Rev. Al Sharpton doesn’t mind title of new documentary about him: ‘Loudmouth’ says it all

Producers of a new documentary on the Rev. Al Sharpton told him they had three conditions for his involvement: He’d have no editorial control, the film would have a white director and the title would be “Loudmouth.”

“I said, ‘Loudmouth,’” Sharpton recalled later. “Let me think about that last one.”

A day later, Sharpton was on board.

“All of the guys I grew up admiring, Martin Luther King, Jesse Jackson, they were southerners,” Sharpton told the Daily News. “I grew up in New York. We had to compete with Broadway lights, Times Square, Radio City Music Hall and the World Trade Center. In New York, you had to be loud. You had to take it to the edge and not go over the edge.”
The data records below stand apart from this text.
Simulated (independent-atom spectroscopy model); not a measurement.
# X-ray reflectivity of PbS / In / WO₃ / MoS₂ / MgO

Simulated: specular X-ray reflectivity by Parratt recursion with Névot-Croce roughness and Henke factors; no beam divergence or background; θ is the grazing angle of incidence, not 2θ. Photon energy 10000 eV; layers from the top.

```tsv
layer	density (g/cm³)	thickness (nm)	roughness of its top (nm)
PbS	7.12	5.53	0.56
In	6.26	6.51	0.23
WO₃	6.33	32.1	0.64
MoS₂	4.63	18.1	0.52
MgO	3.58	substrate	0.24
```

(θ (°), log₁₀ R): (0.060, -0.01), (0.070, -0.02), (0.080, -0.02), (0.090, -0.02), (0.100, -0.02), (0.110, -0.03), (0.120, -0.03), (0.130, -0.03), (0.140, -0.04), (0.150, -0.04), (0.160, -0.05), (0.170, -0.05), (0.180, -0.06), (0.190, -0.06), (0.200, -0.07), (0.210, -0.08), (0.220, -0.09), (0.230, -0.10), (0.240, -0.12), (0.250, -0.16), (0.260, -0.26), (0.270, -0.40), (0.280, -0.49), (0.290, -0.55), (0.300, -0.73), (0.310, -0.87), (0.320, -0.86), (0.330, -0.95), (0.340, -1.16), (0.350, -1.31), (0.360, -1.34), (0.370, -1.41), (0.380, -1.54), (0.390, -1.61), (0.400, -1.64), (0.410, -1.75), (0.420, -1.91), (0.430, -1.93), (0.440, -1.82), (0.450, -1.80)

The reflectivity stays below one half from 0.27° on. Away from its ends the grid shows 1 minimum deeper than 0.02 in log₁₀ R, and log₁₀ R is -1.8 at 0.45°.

Sharpton, 68, has been called worse: Charlatan, rabble rouser, race baiter, poverty pimp, huckster, fraud, opportunist. He has been called those things by Black and white people.

After more than 50 years in the racial justice fight — from Howard Beach to George Floyd — Sharpton said the names he has been called just goes along with the territory.

“I was ready for the attacks, because I had been trained,” Sharpton said.

He said the attacks became difficult when his two daughters became old enough to understand what they were seeing.

Sharpton talks a lot about family in the film, the father who abandoned them, and the mother who steered him toward meaningful mentors.

“That clip they played of my mother, I never saw that,” he said.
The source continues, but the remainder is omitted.